The old adage You can’t teach an old dog new tricks most certainly should be modified to suit my two venerable senior cats. In a bizarre fit of creativity I did the unthinkably German thing and got my scissors and glue out and began to basteln, which you all know I detest. The link I just shared is something I have to laugh at now after four years of living in Germany. In it I stipulate that there are two things I refuse to do while living here, namely make jam and do arts and crafts. So what am I doing three days after making my first batch of strawberry jam? Ha! Yes, arts and crafts. So here I am eating humble pie on a Monday…
Let me say that although I am very good at arts and crafts, can handle tools for minor plumbing and carpentry, I don’t do any of it for pleasure – it remains strictly utilitarian. Well, in many cases out of love and affection for the recipient or end-user as well. In this case I thought I was doing Cherry and Lolita a favour.
Pinterest and Instagram are the most godawful time wasters but I have to admit they do dish out some pretty good ideas from time to time. That’s where I got the idea of a puzzle board for my cats to make them work a little harder for their treats. Keep in mind that these are two (and too) old rescue cats that have eluded the concept of playtime. They are just coming around to understanding cuddles and embracing the idea that it’s OK to ask for cuddle time, and be vocal about it. My heart breaks each time they look at me with hesitant and shy eyes, incredibly insecure about what they are asking, and terrified of being rejected.
You can buy a fancy schmansy puzzle board online that was probably designed by animal psychologists and marketing geniuses, spend a fortune on it and have the cat reject it. Or you can take assorted household items and transform them all in a kitty treat obstacle course that will still be rejected, but at least you don’t feel bad about spending the money.
I began with the two leftover strawberry crates from the jam last week. It’ was a good thing I hadn’t gotten around to disposing them yet, so they were put to good use. Then I cut up an empty roll of paper towels and an empty egg carton. Note, you can use the exact same items to create a seeding station, but I will do that next week… watch this space.
Then fill it up with dry food and kitty treats
Voila! The puzzle board is ready. Looked simple enough for the very uncomplicated minds of my old ladies. The question was whether it would be understood and accepted. They are both very greedy for treats and could live on them given the chance. Puzzles, however, seem to be from a dimension they have never ventured into.
I placed the board in the middle of the living room and waited for my first customer.
Cherry smelled the treats immediately and came around to inspect.

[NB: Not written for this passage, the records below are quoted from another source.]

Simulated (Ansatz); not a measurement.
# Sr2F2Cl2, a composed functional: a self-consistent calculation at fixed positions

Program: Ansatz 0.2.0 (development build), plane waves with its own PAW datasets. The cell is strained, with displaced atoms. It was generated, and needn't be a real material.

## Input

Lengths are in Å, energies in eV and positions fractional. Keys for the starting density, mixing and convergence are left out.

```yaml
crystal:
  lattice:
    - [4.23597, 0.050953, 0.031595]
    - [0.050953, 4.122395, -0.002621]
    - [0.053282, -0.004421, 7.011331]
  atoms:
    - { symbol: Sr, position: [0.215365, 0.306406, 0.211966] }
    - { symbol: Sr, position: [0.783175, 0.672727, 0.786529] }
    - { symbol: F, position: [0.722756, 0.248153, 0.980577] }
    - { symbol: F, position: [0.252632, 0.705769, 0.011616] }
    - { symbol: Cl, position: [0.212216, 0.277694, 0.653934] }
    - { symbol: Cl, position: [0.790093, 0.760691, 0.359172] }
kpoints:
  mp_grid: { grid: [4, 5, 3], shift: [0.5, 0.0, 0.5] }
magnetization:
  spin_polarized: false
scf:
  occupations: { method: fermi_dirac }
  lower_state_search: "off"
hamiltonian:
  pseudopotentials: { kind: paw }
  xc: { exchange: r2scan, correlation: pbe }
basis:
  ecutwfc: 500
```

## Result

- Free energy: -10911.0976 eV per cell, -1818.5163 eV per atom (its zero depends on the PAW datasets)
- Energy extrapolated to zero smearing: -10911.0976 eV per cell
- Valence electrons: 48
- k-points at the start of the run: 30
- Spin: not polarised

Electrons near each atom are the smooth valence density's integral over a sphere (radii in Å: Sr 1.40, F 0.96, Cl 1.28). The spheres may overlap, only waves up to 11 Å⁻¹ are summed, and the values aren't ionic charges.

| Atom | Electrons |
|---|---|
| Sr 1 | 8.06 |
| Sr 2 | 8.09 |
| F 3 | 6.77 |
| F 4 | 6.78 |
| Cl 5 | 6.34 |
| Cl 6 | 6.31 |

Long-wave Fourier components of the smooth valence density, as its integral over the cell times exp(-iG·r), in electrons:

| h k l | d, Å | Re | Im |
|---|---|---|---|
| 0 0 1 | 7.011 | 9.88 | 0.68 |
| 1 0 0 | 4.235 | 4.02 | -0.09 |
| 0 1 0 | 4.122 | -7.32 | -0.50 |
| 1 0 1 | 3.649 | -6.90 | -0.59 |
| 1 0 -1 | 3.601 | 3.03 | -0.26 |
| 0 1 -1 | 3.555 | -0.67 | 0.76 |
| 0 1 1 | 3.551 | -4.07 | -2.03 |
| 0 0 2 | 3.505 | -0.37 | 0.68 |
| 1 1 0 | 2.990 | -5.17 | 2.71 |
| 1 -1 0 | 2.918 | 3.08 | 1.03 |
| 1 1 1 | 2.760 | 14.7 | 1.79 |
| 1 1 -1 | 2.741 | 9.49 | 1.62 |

Then came Grandmother Loli, completely oblivious and caught up in her dementia… she looked right past it.
Box? What box?
Why is this here? I might trip over it
A few minutes later she returned, having forgotten the box’s existence. This time she used up all her grey matter to focus and concentrate – for a grand total of 45 seconds. She determined there were treats somewhere close by…
Ooooh, here’s something new
Uh, why are the bowls so weird?
How do I reach them with my tongue?
What am I doing here?
What planet am I on?
Oh, my pillow is over there
About an hour later they ladies tried to confront the beast again, putting their heads together. It was a comedy of snorts and errors.
Crap, this is rocket science
What do we do now?
I can smell the treats
Me too but how do we get them?
I guess we tell Mom exactly how we feel.
It never occurred to either of them to use their paws. They completely ignored the board today and keep giving me a dirty look each time they pass it and smell the treats.